Louis Taylor, who served four decades in prison for the downtown Pioneer Hotel fire in 1970, was arrested Thursday in connection with an armed robbery.

Tucson police arrested Taylor, 63, after video surveillance at the Riverpark Inn on West Cushing Street showed him walking behind the counter where the clerk was standing and demanding money.

Taylor took an undisclosed amount of money in the robbery in June, police said, and assaulted the clerk with a baseball bat, causing minor injuries. He then fled the hotel. Video and forensic evidence collected at the scene resulted in the positive identification of Taylor, police said.

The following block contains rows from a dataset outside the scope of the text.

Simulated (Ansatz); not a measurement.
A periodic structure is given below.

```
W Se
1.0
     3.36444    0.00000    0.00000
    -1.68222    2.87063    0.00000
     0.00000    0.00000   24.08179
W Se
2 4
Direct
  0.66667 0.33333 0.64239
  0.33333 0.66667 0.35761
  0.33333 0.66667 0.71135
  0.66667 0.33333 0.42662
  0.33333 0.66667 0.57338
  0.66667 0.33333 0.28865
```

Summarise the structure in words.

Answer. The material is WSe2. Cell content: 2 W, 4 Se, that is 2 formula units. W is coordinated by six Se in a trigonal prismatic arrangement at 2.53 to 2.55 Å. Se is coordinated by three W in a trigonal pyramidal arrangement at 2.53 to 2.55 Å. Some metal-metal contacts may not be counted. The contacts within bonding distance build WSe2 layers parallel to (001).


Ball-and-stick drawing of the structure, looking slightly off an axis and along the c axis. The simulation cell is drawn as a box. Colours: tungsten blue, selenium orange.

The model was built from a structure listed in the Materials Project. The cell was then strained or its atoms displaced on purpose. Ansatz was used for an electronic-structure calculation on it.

The arrest came four years after he was released from prison, where he served more than 40 years following his 1972 conviction for killing 28 of the 29 people who died in the hotel fire in 1970. He was sentenced to 28 concurrent life sentences.

Legal advocates launched a yearslong campaign to free him, alleging the prosecution withheld evidence, communicated inappropriately with jurors and spoke with the judge without defense lawyers present. Advances in forensic fire science also cast doubt on the methods used by fire investigators at the Pioneer Hotel.

Taylor spent decades in prison for “horrific crimes he didn’t commit,” which happens “more frequently than we realize,” said Joel Feinman, the Pima County public defender representing Taylor in the armed robbery case.

“It really just shows the terrible effect the criminal justice system can have,” Feinman added.

Taylor, who was 16 years old when the Pioneer fire broke out, maintained his innocence throughout his time in prison. Through a plea agreement with the Pima County Attorney’s Office, Taylor pleaded no contest to the murder charges in 2013 and was released.

Taylor declined to be interviewed by the Arizona Daily Star for this story. But in the years since his release, he told Star reporters about his struggles. The outpouring of financial support that came with his much-publicized case, including an online fundraising campaign, didn’t last and he found himself living outdoors at times.

“He’s been homeless for a while now,” said Andy Silverman, a law professor at the University of Arizona who worked on Taylor’s case for about 15 years with the Arizona Justice Project.

“He had nothing, other than what supporters would give him now and then,” Silverman said.

Although Taylor is a “smart guy” with an “amazing memory,” he grew up in prison and left without any particular skills, Silverman said.

In the armed robbery case, Feinman said he plans to ensure that the “problems that plagued” the 1972 trial don’t occur again.

County Attorney Barbara LaWall could not be reached for comment.

At a news conference after the 2013 hearing, LaWall said “justice would best be served in light of unique facts of this particular case by allowing Louis Taylor to plead no contest at this time, whereupon the court then could affirm his guilt and then he would receive time served in this case of 42 years.”

Prosecutors remain “absolutely convinced that the jury came to the right verdict,” said Deputy County Attorney Rick Unklesbay.

A year after Taylor was released and in the midst of a nationwide movement to investigate claims of innocence made by prisoners, the County Attorney’s Office created a Conviction Integrity Unit.

Unklesbay is the sole lawyer assigned to the unit, which he said is designed to see if those claims can be substantiated. He hasn’t found any cases in which prisoners have been “factually innocent,” but the unit has helped release several people who “didn’t get a fair shake at sentencing.”

One example he gave was Eddie Collins, who was released from prison in 2016 after serving more than 40 years for his role in a murder in which his brother killed a man.

Providing support for recently released prisoners “would be a wonderful thing,” Unklesbay said, but the County Attorney’s Office does not have the funds for it.

Instead, they depend on community-based programs that are “few and far between,” especially when it comes to helping those with mental illnesses or substance abuse problems, he said.

Taylor sued the city of Tucson and Pima County in federal court in 2015, alleging racial discrimination, failing to properly train police officers, conspiracy, and deliberate indifference to prosecutorial misconduct. That lawsuit remains ongoing.

Taylor will remain in custody until his July 24 preliminary hearing, Feinman said. His bond is $4,500.